People look at damages caused by Hurricane Otis in Acapulco, Mexico, October 26, 2023. Image Credit: REUTERS

Acapulco: Hurricane Otis killed at least 27 people as it lashed Mexico’s beach resort city of Acapulco as a scale-topping category 5 storm, officials said Thursday, in what residents called a “total disaster.”

The storm crashed into Acapulco with furious winds of 270 kilometers per hour, largely cutting off communications and road links with the region.

President Andres Manuel Lopez Obrador arrived at the scene late Wednesday, after his convoy found roads blocked by landslides and other debris, forcing top officials to abandon their vehicles and walk the final miles.

The closures meant some residents slogged for hours through mud and debris in an attempt to find food and shelter.

“Acapulco is a total disaster. It is not what it was before. The park was totally destroyed, the buildings, all the streets,” said 24-year-old Eric Hernandez, who made the decision to leave on foot.

“The shops had all been looted, people were fighting for things. So we decided to walk as there wasn’t anything left there,” he said.

Others said an overflowing river and collapsed bridges had cut off communities near Acapulco.

“A lot of people got stuck on the other side of the river in our village, which was overflowing a lot. People were left homeless, there’s no electricity,” said Israel Perez, a 21-year-old baker.

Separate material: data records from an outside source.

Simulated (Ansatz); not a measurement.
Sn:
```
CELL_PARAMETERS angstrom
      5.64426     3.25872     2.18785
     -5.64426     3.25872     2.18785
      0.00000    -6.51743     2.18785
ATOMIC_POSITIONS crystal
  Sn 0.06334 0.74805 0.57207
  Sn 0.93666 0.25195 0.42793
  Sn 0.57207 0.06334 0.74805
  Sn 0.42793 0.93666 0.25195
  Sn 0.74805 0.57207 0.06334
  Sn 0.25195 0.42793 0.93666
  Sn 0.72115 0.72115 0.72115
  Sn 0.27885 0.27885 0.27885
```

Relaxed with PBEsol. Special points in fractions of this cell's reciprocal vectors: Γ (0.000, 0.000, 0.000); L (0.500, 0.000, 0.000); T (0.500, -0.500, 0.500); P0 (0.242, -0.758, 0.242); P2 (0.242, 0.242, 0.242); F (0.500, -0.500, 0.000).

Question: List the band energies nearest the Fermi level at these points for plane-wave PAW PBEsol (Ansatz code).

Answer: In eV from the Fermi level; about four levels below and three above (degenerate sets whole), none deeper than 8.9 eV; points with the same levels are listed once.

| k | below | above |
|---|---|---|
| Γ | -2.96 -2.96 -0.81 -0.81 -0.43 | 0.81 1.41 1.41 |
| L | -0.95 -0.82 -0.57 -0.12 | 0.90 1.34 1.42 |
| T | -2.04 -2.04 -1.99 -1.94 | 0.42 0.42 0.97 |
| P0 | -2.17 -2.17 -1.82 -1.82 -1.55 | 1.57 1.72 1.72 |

Mexican President Andres Manuel Lopez Obrador (3-L) and members of his cabinet walk on the mud as they visit the El Kilometro 42 community, near Acapulco, Guerrero State, Mexico, after the passage of Hurricane Otis, on October 25, 2023. Image Credit: AFP

Security Minister Rosa Icela Rodriguez told a news conference Thursday that 27 people were dead and four were missing.

Aid convoy

A convoy carrying humanitarian aid set off to try to reach Acapulco - home to about 780,000 people - by land since the airport was closed, authorities said.

Otis rapidly strengthened to the most powerful category of the five-step Saffir-Simpson scale before hitting land overnight Tuesday-Wednesday, taking authorities by surprise.

“Rarely, according to records, does a hurricane develop so quickly and with such force,” Lopez Obrador said.

People recounted a terrifying ordeal as Otis made landfall on the usually sun-kissed resort town.

“The building shook as if there was an earthquake,” Citlali Portillo, a tourist accommodation manager, told the television channel Televisa, adding that she had taken shelter in a bathtub.

Videos posted on social media showed severely damaged hotels and other buildings, including many shattered windows.

Tourists used beds and mattresses for protection in their hotel rooms, once windows were blown out.

Toppled trees were seen in the debris-strewn streets and a shopping mall appeared to have suffered major structural damage in Acapulco, located in the southern state of Guerrero.

More than 500 emergency shelters were opened for residents.

Hurricanes hit Mexico every year on both its Pacific and Atlantic coasts, usually between May and November, though few make landfall as a Category 5.

In October 1997, Hurricane Pauline hit Mexico’s Pacific coast as a Category 4 storm, leaving more than 200 people dead, some of them in Acapulco.

It was one of the deadliest hurricanes to batter Mexico.

In October 2015, Patricia became the most powerful hurricane ever recorded, pummeling Mexico’s Pacific coast with sustained winds of 200 miles per hour.

But the storm caused only material damage and no deaths as it made landfall in a sparsely populated mountainous area.

Just this week, Tropical Storm Norma left three people dead, including a child, after making landfall for a second time in the northwestern state of Sinaloa.

Earlier this month, two people died when Category 4 Hurricane Lidia struck the western states of Jalisco and Nayarit.

Scientists have warned that storms are becoming more powerful as the world gets warmer with climate change.